The program reflects $650 million in cuts to the highways and $880 million in reductions to rail and transit. CTB says the highway declines are largely a result of continued state and federal revenue shortfalls, while the transit and rail declines are mainly attributed to the transfer of $776 million in Dulles Corridor Metrorail Project funding to the Metropolitan Washington Airports Authority.

“The commonwealth is facing a crisis in transportation funding,” says Pierce R. Homer, Virginia secretary of transportation. “These drastic reductions reflect our ongoing challenge to meet federal obligations and state maintenance needs while experiencing drastic declines in state and federal revenues. We are fortunate to have been able to maintain our rail and transit programs and services.”

VDOT will reduce the total number of rest areas it operates from 42 to 23, electing to retain six rest areas initially slated to close; these include four facilities along the Interstate 81 corridor (Radford south, Ironto north, Fairfield south and New Market north) and two truck-only facilities in Dale City in Northern Virginia. VDOT says these changes represent $9 million in annual savings.

The department will address truck parking concerns by retaining the two I-95 Dale City truck-only facilities and replacing the “two-hour” commercial parking rule in rest areas with “no overnight parking.” VDOT says this will allow truck drivers to better manage their mandated 10-hour rest periods so long as they do not park in any facility from dusk through dawn within any 24-hour period. VDOT says it will replace 225 truck parking spaces lost to facility closures by reconfiguring parking lots at some remaining facilities.

VDOT also outlined the final listing of planned facility closures, including 15 VDOT field administrative units – called residencies – and streamlining equipment shops, materials labs and operations centers. These closures will begin this year as the agency reconfigures its operations to reflect long-term reductions in the number of construction projects, workload, staffing and equipment needs.

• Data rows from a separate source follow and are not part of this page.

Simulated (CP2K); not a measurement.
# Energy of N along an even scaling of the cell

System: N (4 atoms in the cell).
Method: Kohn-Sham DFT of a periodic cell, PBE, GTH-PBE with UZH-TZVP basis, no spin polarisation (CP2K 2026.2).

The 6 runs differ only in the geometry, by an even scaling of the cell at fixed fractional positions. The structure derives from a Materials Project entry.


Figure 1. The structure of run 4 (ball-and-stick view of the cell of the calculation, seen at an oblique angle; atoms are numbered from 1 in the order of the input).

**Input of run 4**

“These are not easy decisions to make,” says David. S. Ekern, VDOT commissioner. “It is a sobering reality that we cannot balance our budget with the drastic reduction to the construction program. We must also scale back on services to motorists. Even with these sacrifices, we still face the need for a significant reorganization that will shrink VDOT’s staffing by 1,000 full-time and 450 part-time employees.”

The commonwealth says it will continue to pursue federal legislation changes necessary to allow future rest area commercialization, currently prohibited by law.